But there was only one quarterback at the event trying to catch the eye of at least one NFL team.
"He just wants a shot," Justin Hoover said.
Hoover is an owner and instructor at Spin It Quarterback Academy, and has been grooming former Western QB Travis Partridge for the next level.
"I was more anxious than anything just to do it," Partridge said of his pro day. "There was no real apprehension or anything like that. It was just, go get 'em."
Partridge went after it in combine tests like the vertical jump and 40-yard dash, as well as throwing workouts to show off his arm.
"I thought it went well. It felt smooth, it looked smooth, not a lot of incompletions. It's definitely a benefit to me to work out knowing that I built myself here."
"The throws that people wanted to see today he made everyone of them, so I was really pleased with the way it went," Hoover said.
Since wrapping up his college career at Missouri Western, Partridge has begun working with Hoover, a former Pitt State quarterback.
And as a promoter of Division II football and the MIAA, Hoover sought out Partridge.
"There's more and more every year that are getting an opportunity, and that's kind of why I was drawn to Travis. Our relationship became pretty tight just knowing that the intentions were to get that name out there and really help along the way."
Now the two are working to overcome the Division II stereotype. In 2013, there weren't any D-II quarterbacks on active NFL rosters, and only one Division II quarterback's been drafted in the last decade.

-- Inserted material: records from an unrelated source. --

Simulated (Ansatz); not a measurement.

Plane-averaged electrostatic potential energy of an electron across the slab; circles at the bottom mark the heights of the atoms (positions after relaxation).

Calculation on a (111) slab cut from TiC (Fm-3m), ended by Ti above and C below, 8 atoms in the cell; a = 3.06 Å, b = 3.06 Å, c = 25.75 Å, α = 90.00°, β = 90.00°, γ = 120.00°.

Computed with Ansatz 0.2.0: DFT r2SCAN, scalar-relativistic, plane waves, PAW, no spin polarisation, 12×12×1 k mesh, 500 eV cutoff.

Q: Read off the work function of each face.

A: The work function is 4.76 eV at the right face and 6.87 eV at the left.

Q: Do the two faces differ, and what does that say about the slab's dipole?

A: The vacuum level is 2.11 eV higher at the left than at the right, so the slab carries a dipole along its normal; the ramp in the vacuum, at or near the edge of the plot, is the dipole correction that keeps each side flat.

"I think that there are some obstacles that you fight," Hoover said. "We talk a little bit about going into it with one strike against you because they don't know the level of competition that you've played against on a weekly basis."
Now Partridge is hoping the skills that earned him all-MIAA accolades three times will catch the eye of a team at the next level.
"The scouts I talked to today said it was very positive," Partridge said. "They're very positive and liked what they saw today so you never know. It just takes one person to like you."
"I think a workout like today gives him a really good chance to get that shot," Hoover said. "After that, he'll work hard enough to give him his best opportunity and compete hard, and that's all he can ask for."